ALBERTA ENVIRONMENT AND PARKS ATTEMPTS TO CLEAR UP WATER APPLICATIONS BACKLOG AT EXPENSE
OF UNKNOWING RANCHERS
This story is brought to you in part by
By Cori Marshall
On January 26, 2018, the Wilson Law Office in St. Albert, Alberta filed a Notice of Appeal for Brower Ranching Co. Ltd. The notice describes the ranch as a "traditional Agricultural user" and is in direct response to Alberta Environment and Parks "Director's denial of the 2001 Application for Diversion of Water."
This is the fourth generation of Browers to operate this ranch. The notice indicates that the "original water source was developed by the North West Mounted Police in 1910." The family had since augmented the water sources in the 1950s and 1980s.
Between 1980 and 1996 Alberta regulated water taking and water use through the Water Resources Act, under this legislation farmers and ranchers could "use water for livestock watering and household uses without the requirement to obtain a licence."
The Water Act was enacted in 1996 and would "allow existing farmers and ranchers to continue their traditional use of water." Under this new regulatory document farmers and ranchers were obliged to "codify their traditional user water rights prior to December 31, 2001."
It was on November 29, 2001 that an application was filed for Brower Ranching Co. Ltd., and that application was received on December 7 of that year.
On December 27, 2017, a letter was received by the family stating that "review of the submission revealed that further information is required in order to consider your application complete." The Director subsequently closed the file and invited the family to re-apply, though the window closed on traditional water use application sixteen years ago.
It is odd that AEP would come back on a water use application a decade and a half later, so we contacted the government department to find out why this is taking place.
Jason Penner, Communications Advisor for AEP, informed Water Today that "Water Act staff are reviewing 1050 backlog applications from Calgary and South; applications range from agricultural, commercial and municipal."

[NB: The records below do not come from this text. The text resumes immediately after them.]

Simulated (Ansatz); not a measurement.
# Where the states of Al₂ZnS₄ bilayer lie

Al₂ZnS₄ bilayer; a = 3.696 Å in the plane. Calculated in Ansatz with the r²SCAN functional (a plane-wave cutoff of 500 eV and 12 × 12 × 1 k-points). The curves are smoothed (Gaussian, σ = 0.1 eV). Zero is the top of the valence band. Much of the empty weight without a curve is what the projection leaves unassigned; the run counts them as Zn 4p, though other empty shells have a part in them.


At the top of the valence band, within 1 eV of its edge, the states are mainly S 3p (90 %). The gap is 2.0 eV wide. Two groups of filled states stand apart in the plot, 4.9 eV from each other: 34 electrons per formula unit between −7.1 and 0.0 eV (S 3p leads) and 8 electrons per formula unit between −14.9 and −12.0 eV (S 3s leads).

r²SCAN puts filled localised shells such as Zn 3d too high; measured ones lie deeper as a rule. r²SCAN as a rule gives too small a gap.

When asked why applications from over a decade ago were now being reviewed and closed he responded "AEP is closing a small number of water allocation applications where the applications have missing or insufficient information and attempts have been made to have the applicant provide information with no response."
In the case of the Brower family's ranch, the family claimed that they were "not aware of any request for information."
The "decision to close these files was made so the department can focus on applications that are progressing," Penner said.
There were no issues with well operators or the wells themselves, Penner underlined that the "goal is to reduce the backlog of more than 1000 applications in southern Alberta to focus on current applications."
The Brower ranch and others in the same predicament would be in violation of the Water Act should they continue to take water as they did under normal circumstances. The other side of the coin is the Alberta government is trying to lighten their workload. Seemingly two incompatible positions.